The new forums will be named Coin Return (based on the most recent vote)! You can check on the status and timeline of the transition to the new forums here.
Can you please give me a concise picture of the difference between a population variance and sample variance and why that difference means the sample variance is computed by dividing by n-1, and not n like in the population variance?
The textbook is being unbelievably vague about it, just spouting formulas. It also goes on about degrees of freedom and bias and I am totally lost. Wikipedia is absolutely no help either.
I just want to understand conceptually why they are computed differently, considering the sample is just a subset of the population.
When you compute a sample variance, what you're really trying to do is estimate the variance of the population. Because you know you aren't going to estimate perfectly, you want to be conservative in your estimate. Conservative in this context means stating the variance as larger than you otherwise would, since most conclusions you want to reach would be helped by a smaller variance. So, you divide by a smaller number than you otherwise would.
That's the justification for it. I cannot even come close to remembering the math behind the justification 8! years after learning it.
That n-1 is known as Bessel's correction. Now you may be thinking "Correction?? That sounds a lot like a fudge factor." You would be correct. Statistics is all voodoo math, man, it's just highly useful voodoo math with some really good justifications behind it.
The best informal and fairly intuitive explanation for Bessel's correction is mentioned briefly by the wikipedia article: when you use a sample mean to compute a sample variance you are effectively removing one degree of freedom. When computing population variance, your "sample" is the entire population, and so your "sample" mean is in fact the actual mean of the distribution. It's easy to see, modifying the calculation on the wikipedia article, that the n/(n-1) fudge factor is not necessary if you can use the actual mean of the distribution rather than a sample mean.
Wow, that's really ghetto, I didn't know that myself.
Basically, it's an unbiased estimator (as you get more samples, you converge on the correct value) and it's slightly higher *depending on n* (which is a related point).
So if n=5, you multiply by 5/4 = 1.25, since you don't have a lot of samples. If n=1000, you multiply by 1001/1000 = 1.001, which is much smaller. So it's a function of n that decreases non-linearly as you get more data. Obviously as n goes to infinity, (n/(n-1)) will approach 1, so you won't be correcting anymore, which is why this is an unbiased estimator.
Basically: it has all of the properties that a fudge factor should have, and it works decently in practice. Voodoo math but with a little reasoning sprinkled on top to taste.

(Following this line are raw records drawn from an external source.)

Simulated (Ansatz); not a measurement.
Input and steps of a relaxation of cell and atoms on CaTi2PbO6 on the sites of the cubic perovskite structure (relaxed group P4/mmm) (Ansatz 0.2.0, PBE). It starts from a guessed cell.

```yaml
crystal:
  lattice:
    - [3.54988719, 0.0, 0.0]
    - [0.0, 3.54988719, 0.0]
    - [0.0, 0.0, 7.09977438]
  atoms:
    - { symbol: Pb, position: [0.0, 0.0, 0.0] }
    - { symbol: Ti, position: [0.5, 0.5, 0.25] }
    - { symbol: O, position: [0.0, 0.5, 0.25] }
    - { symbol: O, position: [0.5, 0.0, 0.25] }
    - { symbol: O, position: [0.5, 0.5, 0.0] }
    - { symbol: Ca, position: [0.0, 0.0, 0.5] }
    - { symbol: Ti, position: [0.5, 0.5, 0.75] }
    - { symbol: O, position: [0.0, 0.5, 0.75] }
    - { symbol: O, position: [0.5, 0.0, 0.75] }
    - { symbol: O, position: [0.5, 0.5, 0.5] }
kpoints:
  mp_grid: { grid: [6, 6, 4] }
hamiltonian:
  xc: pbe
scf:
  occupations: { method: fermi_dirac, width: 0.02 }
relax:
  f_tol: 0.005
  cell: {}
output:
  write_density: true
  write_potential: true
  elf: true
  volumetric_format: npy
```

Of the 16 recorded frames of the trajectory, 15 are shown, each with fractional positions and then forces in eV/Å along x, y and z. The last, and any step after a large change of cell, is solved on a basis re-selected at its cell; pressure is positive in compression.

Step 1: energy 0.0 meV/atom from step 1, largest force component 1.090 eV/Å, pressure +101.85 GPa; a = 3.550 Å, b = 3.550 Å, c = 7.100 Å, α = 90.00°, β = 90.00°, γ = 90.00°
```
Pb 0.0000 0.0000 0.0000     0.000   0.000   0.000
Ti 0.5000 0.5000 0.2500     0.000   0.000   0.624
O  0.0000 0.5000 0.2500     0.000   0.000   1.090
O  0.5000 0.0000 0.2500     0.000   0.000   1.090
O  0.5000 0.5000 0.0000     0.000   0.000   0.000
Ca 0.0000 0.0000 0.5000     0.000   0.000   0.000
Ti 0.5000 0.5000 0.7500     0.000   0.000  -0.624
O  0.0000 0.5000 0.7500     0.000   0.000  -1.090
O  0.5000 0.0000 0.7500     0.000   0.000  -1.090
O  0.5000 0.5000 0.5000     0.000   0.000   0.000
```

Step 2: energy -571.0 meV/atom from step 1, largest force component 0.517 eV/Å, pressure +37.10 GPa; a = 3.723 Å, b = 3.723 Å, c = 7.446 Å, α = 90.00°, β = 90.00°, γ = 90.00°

The basic idea is this: within the population there will be a few examples of extreme values. For example, if you're talking about height, there are a small number of very tall people, and a small number of very short people. These extreme values tend to increase the standard deviation and variance, because they are far from the norm.
OK, so take a sample from the population. Grab 25 people at random. Chances are very good that you won't get a super-tall or super-short person because they're very rare. So your sample will have values closer to the average, so the sample variance will be artificially small as a result. It won't match the population variance, which is what you're trying to do. To account for that, you divide by n-1, because dividing by a smaller number results in a larger result in order for them to match.
There are more complex methods to account for that difference, but the n-1 works well for most situations.
That n-1 is known as Bessel's correction. Now you may be thinking "Correction?? That sounds a lot like a fudge factor." You would be correct. Statistics is all voodoo math, man, it's just highly useful voodoo math with some really good justifications behind it.
This page goes into the meat of the matter.
One reason for "why n-1?" is that you are using the sample mean, xbar = (x_1 + x_2 + ... + x_n) / n, to compute the sample variance, instead of the true mean. Bessel's correction just makes it so the sample variance is an unbiased estimator of the true variance, which means the expected value of the estimator is equal to the true value that is being estimated.
Here is another derivation on wikipedia showing that the corrected sample variance is an unbiased estimator:
Note how the variance of the sample mean has to be taken into account when computing the overall expected value of the estimator.
It also goes on about degrees of freedom and bias and I am totally lost.
Degrees of freedom apply when your sample size is under 30. You then use n-2 instead of n-1, and another table comes into play for calculating Z scores, which is considerably smaller and easier to use.
I don't know of the actual explanation behind it, but from the other replies I'd deduct it's to further compensate for the possible error.
ApexMirage on
I'd love to be the one disappoint you when I don't fall down
Posts
That's the justification for it. I cannot even come close to remembering the math behind the justification 8! years after learning it.
Basically, it's an unbiased estimator (as you get more samples, you converge on the correct value) and it's slightly higher *depending on n* (which is a related point).
So if n=5, you multiply by 5/4 = 1.25, since you don't have a lot of samples. If n=1000, you multiply by 1001/1000 = 1.001, which is much smaller. So it's a function of n that decreases non-linearly as you get more data. Obviously as n goes to infinity, (n/(n-1)) will approach 1, so you won't be correcting anymore, which is why this is an unbiased estimator.
Basically: it has all of the properties that a fudge factor should have, and it works decently in practice. Voodoo math but with a little reasoning sprinkled on top to taste.
OK, so take a sample from the population. Grab 25 people at random. Chances are very good that you won't get a super-tall or super-short person because they're very rare. So your sample will have values closer to the average, so the sample variance will be artificially small as a result. It won't match the population variance, which is what you're trying to do. To account for that, you divide by n-1, because dividing by a smaller number results in a larger result in order for them to match.
There are more complex methods to account for that difference, but the n-1 works well for most situations.
IOS Game Center ID: Isotope-X
This page goes into the meat of the matter.
One reason for "why n-1?" is that you are using the sample mean, xbar = (x_1 + x_2 + ... + x_n) / n, to compute the sample variance, instead of the true mean. Bessel's correction just makes it so the sample variance is an unbiased estimator of the true variance, which means the expected value of the estimator is equal to the true value that is being estimated.
Here is another derivation on wikipedia showing that the corrected sample variance is an unbiased estimator:
Note how the variance of the sample mean has to be taken into account when computing the overall expected value of the estimator.
Degrees of freedom apply when your sample size is under 30. You then use n-2 instead of n-1, and another table comes into play for calculating Z scores, which is considerably smaller and easier to use.
I don't know of the actual explanation behind it, but from the other replies I'd deduct it's to further compensate for the possible error.